The New Yorker:
Stupidity is eternal—and more complex than we think.
By Joshua Rothman
A couple of weeks ago, I was at the gym, exercising and musing about an upcoming column, when one of the kids from the front desk ran up to me. “Did you put a lock on a locker?” he asked. I said that I had—and instantly realized that, in a moment of inattention, I’d accidentally padlocked the locker next to the one where I’d stored my stuff. We dashed to the locker room, where a man around my age was bouncing impatiently from foot to foot. His belongings were trapped behind my lock. “Dude, I’m really late,” he said. In a fugue state of embarrassment and remorse, I squinted at my padlock; I had my contacts in, and couldn’t make out the combination. “Can you read this?” I asked him, inanely, before simply clawing my contacts out. I opened the lock, then stepped aside so that he could grab his things and bolt for the door.

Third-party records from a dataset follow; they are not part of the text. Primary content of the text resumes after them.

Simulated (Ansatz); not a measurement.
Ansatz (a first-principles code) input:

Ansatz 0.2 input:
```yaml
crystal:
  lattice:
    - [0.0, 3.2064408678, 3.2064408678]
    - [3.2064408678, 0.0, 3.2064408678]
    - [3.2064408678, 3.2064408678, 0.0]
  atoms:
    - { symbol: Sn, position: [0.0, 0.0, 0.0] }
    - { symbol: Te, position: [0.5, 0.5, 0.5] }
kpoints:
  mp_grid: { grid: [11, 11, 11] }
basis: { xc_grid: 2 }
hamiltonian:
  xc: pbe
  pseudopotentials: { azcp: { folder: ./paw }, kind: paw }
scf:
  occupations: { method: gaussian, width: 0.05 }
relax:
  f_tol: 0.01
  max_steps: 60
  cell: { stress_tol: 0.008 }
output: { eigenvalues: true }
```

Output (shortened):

I felt stupid, obviously—so stupid that, afterward, I could barely concentrate on the heavy weights I was lifting. That could have led to another stupid mistake. Thankfully, a few minutes later, my mood shifted when it occurred to me that I could use the incident to start my column. That’s how stupidity often is—causing problems, but also presenting opportunities. My stupid act had been a useful one, at least to me. To put it differently, I had discovered that I was smart enough to make something out of having been dumb.